But should they be worried at this point?
The answer is simple: absolutely not. Last season Bryzgalov began the year with three straight wins – though he did give up four goals in the third game, a 5-4 win over Vancouver – he then lost five straight games, all of which he allowed at least three goals. It was at that point that he began to find a groove – not to mention the defense began to hold up its end of the bargain.
There are some out there that want to trade Bryzgalov but then where does that leave the Flyers?
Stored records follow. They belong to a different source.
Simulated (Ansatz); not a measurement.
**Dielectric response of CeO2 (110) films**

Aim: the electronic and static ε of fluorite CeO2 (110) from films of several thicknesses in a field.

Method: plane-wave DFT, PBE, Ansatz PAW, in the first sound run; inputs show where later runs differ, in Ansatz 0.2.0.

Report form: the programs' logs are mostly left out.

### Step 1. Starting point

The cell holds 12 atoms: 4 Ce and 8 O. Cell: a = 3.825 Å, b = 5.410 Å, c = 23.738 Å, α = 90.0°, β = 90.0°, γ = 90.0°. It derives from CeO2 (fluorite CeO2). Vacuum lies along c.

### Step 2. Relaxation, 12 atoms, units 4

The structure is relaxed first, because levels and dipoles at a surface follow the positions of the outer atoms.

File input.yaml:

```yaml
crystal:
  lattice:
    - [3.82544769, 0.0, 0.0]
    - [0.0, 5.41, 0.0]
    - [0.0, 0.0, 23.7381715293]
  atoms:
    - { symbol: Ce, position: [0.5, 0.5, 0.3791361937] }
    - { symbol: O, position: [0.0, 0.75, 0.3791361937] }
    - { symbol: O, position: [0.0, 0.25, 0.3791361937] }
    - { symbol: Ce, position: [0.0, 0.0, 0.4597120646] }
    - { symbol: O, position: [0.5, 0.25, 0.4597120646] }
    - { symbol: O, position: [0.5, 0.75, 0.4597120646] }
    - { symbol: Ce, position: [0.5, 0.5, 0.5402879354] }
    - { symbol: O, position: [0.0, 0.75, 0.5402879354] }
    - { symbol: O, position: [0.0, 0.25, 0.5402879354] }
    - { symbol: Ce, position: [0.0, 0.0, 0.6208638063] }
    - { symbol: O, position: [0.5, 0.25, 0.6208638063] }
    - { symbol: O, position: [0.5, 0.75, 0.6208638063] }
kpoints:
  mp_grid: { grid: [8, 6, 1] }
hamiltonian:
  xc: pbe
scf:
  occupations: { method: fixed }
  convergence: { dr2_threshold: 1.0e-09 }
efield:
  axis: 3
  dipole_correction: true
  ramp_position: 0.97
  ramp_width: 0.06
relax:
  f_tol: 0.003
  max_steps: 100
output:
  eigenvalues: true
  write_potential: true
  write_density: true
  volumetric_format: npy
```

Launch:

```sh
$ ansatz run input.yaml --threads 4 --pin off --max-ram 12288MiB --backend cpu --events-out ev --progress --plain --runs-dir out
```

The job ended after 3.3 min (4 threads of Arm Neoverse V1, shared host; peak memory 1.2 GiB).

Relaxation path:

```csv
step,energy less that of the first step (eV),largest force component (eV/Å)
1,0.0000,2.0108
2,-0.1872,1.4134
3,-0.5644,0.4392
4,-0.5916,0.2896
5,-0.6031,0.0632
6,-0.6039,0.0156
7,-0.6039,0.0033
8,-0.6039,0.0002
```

Trading Bryzgalov – who currently has a No Movement Clause – would basically put the team back where it was a few years ago, scrounging to find a serviceable NHL goaltender, while attempting to cultivate what it hopes is the next big talent. Meanwhile, the people would still bother the local sports talk stations and blogs, complaining about the lack of an elite goaltender. What he did in Phoenix, as a member of the Coyotes, shouldn’t be overlooked because he’s still capable of putting up Vezina-like numbers, he simply needs more time. More time to grow as a goaltender; more time to get acclimated to Philadelphia, its media and its fans; and more time to prove his worth.
To want a change now, after one season, is just not the way to do it. While Stanley Cup caliber goaltenders do have a shelf life, they’re not something you give up on after one above-average season, in the hopes of moving on to “Plan B”. He might still have to exorcise the playoff demons, but Bryzgalov was not the reason the Flyers lost to the New Jersey Devils last May – though he wasn’t all that great against Pittsburgh. There sometimes isn’t a quick solution and that might just be the case here.
Though he might not look consistent right now in the KHL, Bryzgalov is continuing to remain active in the hopes that the NHL lockout is soon resolved. If he can get it all out of his system and come back to Philadelphia prepared to prove he is worth that hefty contact, then perhaps Flyers fans will be happy. No matter what the case, his second season in the orange and black could be the most important in determining if the fans want to see him go, or if they want him to stay and hopefully hoist the Stanley Cup.